By Stacey Moncrieff, Editor in Chief, REALTOR® Magazine
I’ve been attending the Equal Opportunity/Cultural Diversity Forum at NAR meetings for years, and it’s striking to me the level of energy and vision that group’s volunteer leaders and staff are bringing to the table today.
Granted, there’s some pride at work: In recent years, the forum has teamed up with members and staff representing REALTOR® Magazine’s Young Professionals Network (YPN). That organization was started — and has been nurtured — by some of the visionary editors at our magazine to build young real estate professionals’ affinity for the publication and the association. Today, YPN has a full-time manager and has spawned more than 80 chapters at local and state REALTOR® associations around the country.
The forum’s leaders — this year’s chair is Sandra Butler of Sibcy Cline Inc. in Cincinnati, Ohio, and the vice chair is Diana Sutherland, GRI, of RE/MAX at the Lake in Laurie, Mo. — recognize that young real estate professionals are part of the most diverse generation in America’s history. By engaging this group, they’re helping to foster diversity in the profession.
That’s important for a number of reasons: A real estate association that reflects the ethnic and racial makeup of the country will be more in tune with consumers; wield greater influence in the public policy arena; and help raise awareness in minority communities about the advantages and responsibilities of real property ownership.
This year’s forum was packed to the gills. Participants broke into groups to talk about strategies for attracting and developing leadership potential among young people; minorities; and gay, lesbian, and transgender communities. I was impressed with the efforts at inclusiveness being made around the country. I sat in on one group, and among the ideas I heard:
- Actively identify potential young and minority leaders and have board members personally invite them to participate in committees.
- Enable participation among less-experienced members by funding scholarships to state, regional, and national meetings.
- Set up a mentoring program that teams young and minority members with association directors.

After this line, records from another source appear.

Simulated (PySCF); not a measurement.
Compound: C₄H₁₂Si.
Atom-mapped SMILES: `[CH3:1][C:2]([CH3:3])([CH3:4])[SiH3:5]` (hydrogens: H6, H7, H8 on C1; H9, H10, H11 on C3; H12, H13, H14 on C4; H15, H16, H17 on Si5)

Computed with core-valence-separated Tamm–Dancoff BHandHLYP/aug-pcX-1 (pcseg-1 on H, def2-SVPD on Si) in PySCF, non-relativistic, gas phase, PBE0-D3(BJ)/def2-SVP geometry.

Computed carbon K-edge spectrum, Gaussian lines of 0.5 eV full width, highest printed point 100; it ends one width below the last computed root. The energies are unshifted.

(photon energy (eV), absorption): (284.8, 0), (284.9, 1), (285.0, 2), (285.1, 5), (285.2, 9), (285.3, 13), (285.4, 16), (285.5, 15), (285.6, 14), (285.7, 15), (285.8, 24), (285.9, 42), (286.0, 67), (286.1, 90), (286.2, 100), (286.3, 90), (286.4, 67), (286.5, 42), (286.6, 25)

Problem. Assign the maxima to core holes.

- Participate in the meetings of primarily minority organizations, such as the National Association of Hispanic Real Estate Professionals and the National Association of Real Estate Brokers — and encourage their members to become involved in the REALTOR® organization.
Most people in my group were having some success at engaging young and minority members, but some said they felt as if they were blowing in the wind. How do you think your REALTOR® association is doing in the areas of generational, cultural, and ethnic diversity? What more could be done?
The forum’s tenor made it clear to me that, for NAR today, opening the doors to new, more diverse leadership is serious business.